Rules for unincorporated associations

ACNC recently circulated a set of rules for unincorporated associations (worked up in conjunction with Justice Connect) and called for comment before 20 November 2015. The rules appear very useful for organisations which are small, do not have particular constitutions, and do not wish to become incorporated as these rules, give guidance for best practice.

The rules follow some of the standards applying in corporate rules, for example, when voting for any decisions in a company, namely for changes to the rules or changes to purposes a special resolution of members is required, that is, one for which 21 days notice has been given and 75% of members voting support.

Standard charity clauses are within the rules was only to permit activities that support the objects, prohibiting distribution of income or assets to members and requiring the association to operate as a registered charity. The winding up provisions require a special resolution and prohibition of distribution to members or organisations unless they are charitable with similar charitable purposes not carried on for profit or gain.

The rules contain an indemnity to protect committee members who could otherwise be sued and that indemnity allows the committee member to be reimbursed from the proceeds of the association.

The rules oblige the association to have a financial year and the standard period 1 July to 30 June has been selected.

The rules identify how membership will be recorded and persons admitted to membership.

The rules permit members to view the rules, general meeting minutes and the Register, but not copies of meeting minutes of the committee unless the committee specifically allows that.
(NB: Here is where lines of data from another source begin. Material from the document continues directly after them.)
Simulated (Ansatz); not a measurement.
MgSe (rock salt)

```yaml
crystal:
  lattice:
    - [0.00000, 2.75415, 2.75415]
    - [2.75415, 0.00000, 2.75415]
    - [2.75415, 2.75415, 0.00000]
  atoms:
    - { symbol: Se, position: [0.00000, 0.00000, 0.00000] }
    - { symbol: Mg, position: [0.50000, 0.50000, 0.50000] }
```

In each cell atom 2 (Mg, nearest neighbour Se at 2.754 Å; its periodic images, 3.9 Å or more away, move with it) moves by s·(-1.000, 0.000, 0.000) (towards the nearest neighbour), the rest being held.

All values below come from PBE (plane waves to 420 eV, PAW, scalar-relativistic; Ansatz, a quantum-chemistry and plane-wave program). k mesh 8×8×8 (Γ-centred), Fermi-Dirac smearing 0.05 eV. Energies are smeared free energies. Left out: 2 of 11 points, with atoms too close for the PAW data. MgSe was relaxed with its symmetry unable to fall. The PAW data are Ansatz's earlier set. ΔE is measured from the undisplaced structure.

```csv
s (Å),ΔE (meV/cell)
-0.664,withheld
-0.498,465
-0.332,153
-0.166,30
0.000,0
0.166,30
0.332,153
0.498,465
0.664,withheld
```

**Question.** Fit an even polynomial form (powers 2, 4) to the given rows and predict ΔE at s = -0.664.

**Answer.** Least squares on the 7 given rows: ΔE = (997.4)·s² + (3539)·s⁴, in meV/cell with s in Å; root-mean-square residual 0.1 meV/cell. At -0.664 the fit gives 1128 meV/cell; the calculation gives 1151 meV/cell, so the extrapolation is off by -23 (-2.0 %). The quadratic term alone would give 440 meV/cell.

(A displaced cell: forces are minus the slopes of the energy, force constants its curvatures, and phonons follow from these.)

The committee is to be empowered with all functions and powers of the association.  A committee member must satisfy the responsible person tests under the ACNC Act

The duties of committee members are set out and mirror many of those required of company directors and committee members of incorporated Associations.  This is strong governance and probably appropriate but it may dissuade individuals from agreeing to act as committee members.

An appropriate dispute resolution process is included as we are all aware that many committees often reach a situation of dysfunction where there are disagreements between members.

Overall the rules appear to be a helpful document.